Despite a difficult start for Tüpraş and the industry, we closed the year with success thanks to a rebound in the sector during the second half-year and our exceptional performance. We achieved all our operational and financial goals, despite many unfortunate external developments, once again confirming the well-deserved trust in the Company. Meanwhile, we continued to create lasting value for our shareholders and our country.
In 2016, developing countries maintained an average annual economic expansion rate of 4.1%, despite the slowdown in China and India. On the other hand, average GDP growth in advanced economies fell from 2.6% to 1.6%. As a result, global economic growth came in at 3.1% in 2016, down 0.1% from a year earlier. The Turkish economy is expected to post 2.9% growth for the year, despite rising foreign exchange rates, terrorist attacks and the treacherous coup attempt. This projected GDP expansion is the result of ongoing infrastructure investments and healthy growth in the first six months of the year.
In addition to the current state of the global economy, OPEC’s production exceeded quotas and markets felt the strong impact of excess supply in 2016. As a result, crude oil prices fluctuated between US$ 26 and US$ 50.7 per barrel during the first half of the year. However, as demand grew stronger toward the end of the year and OPEC decided to cut its oil production, the price of crude oil closed 2016 at US$ 54.9/bbl.

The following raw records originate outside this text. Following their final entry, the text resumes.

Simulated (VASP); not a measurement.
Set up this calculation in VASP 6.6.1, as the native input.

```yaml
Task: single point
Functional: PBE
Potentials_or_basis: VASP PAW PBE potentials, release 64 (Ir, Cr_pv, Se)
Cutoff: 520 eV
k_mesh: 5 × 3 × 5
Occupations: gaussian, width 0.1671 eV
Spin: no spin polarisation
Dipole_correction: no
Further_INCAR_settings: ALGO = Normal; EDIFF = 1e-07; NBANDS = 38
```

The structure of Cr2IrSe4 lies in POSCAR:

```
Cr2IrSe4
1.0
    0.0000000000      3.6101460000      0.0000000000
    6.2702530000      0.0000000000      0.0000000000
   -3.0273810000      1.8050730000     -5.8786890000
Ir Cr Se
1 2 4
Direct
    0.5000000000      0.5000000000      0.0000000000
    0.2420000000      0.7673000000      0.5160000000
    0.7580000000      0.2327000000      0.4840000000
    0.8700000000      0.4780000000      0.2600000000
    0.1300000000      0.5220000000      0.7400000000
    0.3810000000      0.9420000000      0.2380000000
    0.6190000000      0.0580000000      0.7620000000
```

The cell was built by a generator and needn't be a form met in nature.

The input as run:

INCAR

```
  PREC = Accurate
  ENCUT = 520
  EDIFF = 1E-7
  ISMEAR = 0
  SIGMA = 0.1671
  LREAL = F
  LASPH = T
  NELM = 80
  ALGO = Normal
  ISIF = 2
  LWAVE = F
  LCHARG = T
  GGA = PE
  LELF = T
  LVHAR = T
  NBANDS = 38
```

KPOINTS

After expanding by 2.1 million barrels/day in 2015, well above the previous five-year average, global oil demand growth dropped to 1.6 million barrels/day in 2016, albeit continuing its uptrend. As a result, world oil-liquid fuel consumption averaged 96.6 million barrels/day for the year. Oil demand growth, driven by low crude oil prices over the past two years, is expected to continue in the coming period, in line with expected global economic growth.
Fluctuating market conditions had a significant impact on product profitability in 2016. Gasoline margins dipped slightly under its high in 2016, nevertheless remaining strong and supporting refining profitability. Consumption was robust during the first half-year, thanks to the mild winter season, with gasoline margins at US$ 14.6/bbl on average during the first six months. However, in the second half of the year, gasoline margins dropped to US$ 11.9/bbl due to high stocks. Meanwhile, diesel and jet fuel margins, continued their decline from the fourth quarter of 2015 into the first quarter of 2016. Despite the modest rebound in the rest of the year, it continued to put downward pressure on refining margins. Even though diesel production surged in line with increased capacity utilization rates worldwide, average diesel margins stood at US$ 8.6/bbl in the first half-year, 47% below the five-year average, due to weak demand. However, diesel margins climbed to US$ 10.1/bbl in the second half of 2016, as maintenance shutdowns started in September and agricultural demand increased.
In 2016, Tüpraş purchased 17 different types of crude oil thanks to the convenient geographic location of Turkey and increased refinery conversion capacity and supply flexibility for crude oil after the commissioning of the RUP facility. Despite maximum capacity utilization, our Company maintained production profitability via high white product yield. In 2016, margins narrowed and regional arbitrage opportunities diminished. Nevertheless, thanks to our robust production, Tüpraş’s domestic sales hit a record high, by increasing 11%, which is above the growth in overall demand in Turkey. In addition to record-high domestic sales, Tüpraş, as an active player in global markets, exported 5.5 million tons of products to 27 countries across the globe, through its international buyer network. As a result, our total sales jumped to 30.3 million tons in 2016-the highest level in our Company’s history.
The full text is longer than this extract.